MPRDA heading for same legal wrangling as Mining Charter

The Constitutional Court

LEGAL experts have warned that amendments to the Minerals & Petroleum Resources Development Act – crucial for regulatory certainty in South Africa’s mining industry – are still not aligned with the Constitution, which could delay its passing into law further, writes Liesl Peyper.


“BACK to the drawing board” was the call from the majority of lawyers who made submissions when the National Council of Provinces (NCOP) held its most recent round of public hearings at the end of June.

The draft Minerals & Petroleum Resources Development Act (MPRDA Bill) has been in limbo since President Jacob Zuma sent it back to Parliament in January 2015, citing constitutional concerns and lack of consultation with communities at provincial level.

During its deliberations, the National Assembly’s portfolio committee on mineral resources did not agree with Zuma’s reservations. The committee then referred the Bill to the NCOP, which facilitated consultations with the public across South Africa’s nine provinces to meet the constitutional obligations for the draft legislation to be signed into law.

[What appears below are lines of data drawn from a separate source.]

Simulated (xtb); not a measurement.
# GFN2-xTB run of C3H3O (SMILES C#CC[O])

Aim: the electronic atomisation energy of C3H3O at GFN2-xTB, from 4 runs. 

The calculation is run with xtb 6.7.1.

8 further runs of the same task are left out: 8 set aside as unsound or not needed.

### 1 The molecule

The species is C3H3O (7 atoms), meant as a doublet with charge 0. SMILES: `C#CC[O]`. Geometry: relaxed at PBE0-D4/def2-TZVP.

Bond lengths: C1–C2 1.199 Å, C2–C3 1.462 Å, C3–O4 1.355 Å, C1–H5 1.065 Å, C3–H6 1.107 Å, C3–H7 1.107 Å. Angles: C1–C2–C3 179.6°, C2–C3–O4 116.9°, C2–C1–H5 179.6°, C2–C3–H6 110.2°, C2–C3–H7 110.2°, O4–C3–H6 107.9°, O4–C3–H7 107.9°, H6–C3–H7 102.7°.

At the last round of public hearings a number of legal experts from among others the Chamber of Mines, the Institute of Race Relations (IRR), law firm Webber Wentzel and the Legal Resource Centre argued that the Bill as it currently stands is still in contravention of the Constitution.

In in its submission, the Chamber of Mines said that a clause included in the MPRDA that would elevate the Mining Charter to law would not pass constitutional muster as it offends the separation of powers between the legislature and the minister.

The Chamber also objected to the beneficiation clause in the amended legislation, which would give the Minister of Mineral Resources unfettered powers to restrict the quantity of minerals available for exports. This clause, it argued, is also inconsistent with South Africa’s international trade obligations and would furthermore amount to an expropriation of the mining company’s income, which was the mine’s property – a contravention of the Constitution.

Also in question at the public hearings were the 57 amendments proposed by the Department of Mineral Resources (DMR), which go beyond the Constitutional reservations raised by Zuma.

To a large extent, the DMR’s amendments were suggested to accommodate the petroleum and gas industry, which had made a number of recommendations during negotiations at Operation Phakisa. Most notably, the DMR agreed to reconsider the free carried interest in the MPRDA, which would allow government to levy 20% interest on all new exploration and production rights as well as further participation interest.

The Legal Resource Centre pointed out that the new proposed amendments go beyond the reservations initially raised by Zuma that rendered the consultation process flawed.

The Centre recommended that the MPRDA Bill be scrapped in its entirety and that the drafting process be started afresh to allow for the DMR’s proposed amendments to be included. Advocate Geoff Budlender, acting on behalf of the Offshore Petroleum Association of South Africa (Opasa), presented an opposing view, however.

He argued that the rules of Parliament allow the NCOP to consider amendments proposed by the DMR when such changes are as a result of consultations with stakeholders and that recommendations emanating from a public participation process cannot be ignored.

The stakeholders present at the public hearing agreed on one matter: that the MPRDA impasse has been going on for too long and that the delay in ratifying the legislation is to the detriment of the mining industry, which has suffered severe blows in the past five years as a result of weakening commodity prices, legislative uncertainty and relentless demands from government.